The Nigerian Navy has arrested nine people that were part of a maritime security team for the possession of firearms.
The Nigerian Navy said the suspects, comprising one American, three Greeks and five Nigerians, was apprehended aboard the Sea Angels 3 in the Gulf of Guinea. Whilst the Nigerian Navy claims the vessel was in Nigerian waters, the owners, US-based Trident Group, maintain the vessel was in international waters at the time and that all weapons were licensed. The weapons included four assault rifles and ammunition.
Nigeria has for some years made it illegal for private security guards to carry weapons on board merchant vessels operating in Nigeria’s territorial waters. This is in spite of continued pirate attacks in the Gulf of Guinea.
Nigerian officials claim the Sea Angels 3 was a suspicious vessel as its tracking and communication equipment had been turned off and it was painted in navy colours.
The suspects were arrested during operation Junction Rain between the US Coast Guard and Nigerian Navy in support of the African Maritime Law Enforcement Partnership. During the operation, over 100 vessels were interrogated and 40 boarded. An oil barge was apprehended over suspected oil theft.
The Gulf of Guinea remains dangerous for seafarers. Reports of attacks in waters between the Ivory Coast and the Democratic Republic of Congo more than doubled in 2018, accounting for six hijackings worldwide, 13 of 18 ships fired on, 130 of 141 hostages taken globally and 78 of 83 seafarers kidnapped for ransom in 2018, according to the International Maritime Bureau.

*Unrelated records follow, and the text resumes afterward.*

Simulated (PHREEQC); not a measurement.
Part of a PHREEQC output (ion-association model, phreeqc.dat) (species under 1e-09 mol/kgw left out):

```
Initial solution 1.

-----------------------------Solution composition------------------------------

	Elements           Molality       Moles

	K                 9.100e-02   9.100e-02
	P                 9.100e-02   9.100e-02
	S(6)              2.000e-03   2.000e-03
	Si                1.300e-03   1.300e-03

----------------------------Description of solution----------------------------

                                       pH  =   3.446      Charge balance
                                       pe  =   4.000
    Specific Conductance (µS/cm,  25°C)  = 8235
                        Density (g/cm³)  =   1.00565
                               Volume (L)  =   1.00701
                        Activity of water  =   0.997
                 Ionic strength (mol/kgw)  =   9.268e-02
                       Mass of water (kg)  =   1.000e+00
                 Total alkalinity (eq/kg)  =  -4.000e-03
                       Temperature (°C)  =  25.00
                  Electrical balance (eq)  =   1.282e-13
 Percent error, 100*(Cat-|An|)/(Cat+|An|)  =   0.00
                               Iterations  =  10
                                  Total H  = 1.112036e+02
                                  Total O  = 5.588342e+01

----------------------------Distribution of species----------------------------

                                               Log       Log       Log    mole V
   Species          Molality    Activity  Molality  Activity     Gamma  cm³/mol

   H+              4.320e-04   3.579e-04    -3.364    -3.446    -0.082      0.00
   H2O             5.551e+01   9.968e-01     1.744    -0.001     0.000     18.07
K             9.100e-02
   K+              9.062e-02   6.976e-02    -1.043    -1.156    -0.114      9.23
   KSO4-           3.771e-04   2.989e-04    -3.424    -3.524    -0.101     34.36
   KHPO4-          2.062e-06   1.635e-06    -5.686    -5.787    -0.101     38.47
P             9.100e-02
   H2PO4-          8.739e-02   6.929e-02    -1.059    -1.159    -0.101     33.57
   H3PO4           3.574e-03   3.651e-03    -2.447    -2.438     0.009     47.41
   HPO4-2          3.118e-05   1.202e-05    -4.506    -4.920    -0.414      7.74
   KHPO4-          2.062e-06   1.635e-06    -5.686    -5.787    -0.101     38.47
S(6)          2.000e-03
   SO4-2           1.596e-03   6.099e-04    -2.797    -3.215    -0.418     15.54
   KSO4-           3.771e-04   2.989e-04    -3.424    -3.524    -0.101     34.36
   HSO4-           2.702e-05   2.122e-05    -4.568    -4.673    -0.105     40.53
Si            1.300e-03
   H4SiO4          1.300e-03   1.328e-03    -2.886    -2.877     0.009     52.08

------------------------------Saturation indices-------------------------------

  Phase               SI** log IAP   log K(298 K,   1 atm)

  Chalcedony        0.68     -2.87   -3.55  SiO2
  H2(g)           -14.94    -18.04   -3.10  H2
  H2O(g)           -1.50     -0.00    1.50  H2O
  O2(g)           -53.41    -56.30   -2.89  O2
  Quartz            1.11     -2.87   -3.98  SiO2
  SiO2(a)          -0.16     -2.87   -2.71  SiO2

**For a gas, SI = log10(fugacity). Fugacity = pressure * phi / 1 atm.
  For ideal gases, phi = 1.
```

The region saw a significant spike in violence in the last quarter of 2018. Vessels were boarded by pirates well outside territorial waters with crew kidnapped and taken to Nigeria and held for ransom.
In a recent attack on 9 March, armed pirates kidnapped five crewmembers from a vessel off Nigeria and shot dead a member of the Nigerian Navy who was guarding the ship.